With the number of cockroach infestations increasing and becoming more severe in recent years, the natural instinct is to apply bait regularly, to be waiting for cockroaches when they arrive. When solving problems, we apply bait as close to the active harborage as we can in a targeted application. But when used as prevention, there’s no targeted application. Bait is applied to all the primary harborages — or at least to those most likely. Once applied, the bait is left to wait for a cockroach to find it.
From my experience, I’ve learned two things are certain: Gel bait is never more effective than the day it was applied, and it loses effectiveness day after day until it’s no more than debris. Eventually, it needs to be scraped off and replaced. Bait stations or arenas may stay fresher longer, but they’re larger and more limited in regard to where they can be placed. They also cost more per placement.
When it comes to long-lasting efficacy in cracks, crevices and voids, we have to remember the phrase “dust is a must.” Dusting voids always has been a fundamental aspect of cockroach control. Just as we did in the old days, dusting cracks and voids allows us to prevent cockroaches — as well as a number of other pests that might appear.
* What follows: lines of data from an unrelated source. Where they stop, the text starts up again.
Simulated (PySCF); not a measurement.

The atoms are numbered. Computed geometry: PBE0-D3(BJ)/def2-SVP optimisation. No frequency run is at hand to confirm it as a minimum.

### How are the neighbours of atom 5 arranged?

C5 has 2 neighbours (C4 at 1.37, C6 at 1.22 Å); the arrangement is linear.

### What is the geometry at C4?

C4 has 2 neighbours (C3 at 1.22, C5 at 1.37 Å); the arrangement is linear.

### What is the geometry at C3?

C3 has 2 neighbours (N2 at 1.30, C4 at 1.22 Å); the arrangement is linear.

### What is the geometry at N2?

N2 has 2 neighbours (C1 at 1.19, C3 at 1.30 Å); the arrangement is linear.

Additionally, insect monitors continue to be the eyes of the technician. They’re the first to indicate activity; and once the pests are trapped, the public won’t see them. A proper array of monitors can achieve:
- Early detection when cockroaches arrive.
- Focused inspections for elimination.
- Indications of when an infestation has been eliminated.
- Documentation of ongoing cockroach-free conditions.
The best advice when using tools is to use them where they’re best suited. Apply dusts to crevices and voids, place monitors to watch for activity and use baits to eliminate cockroaches when they appear.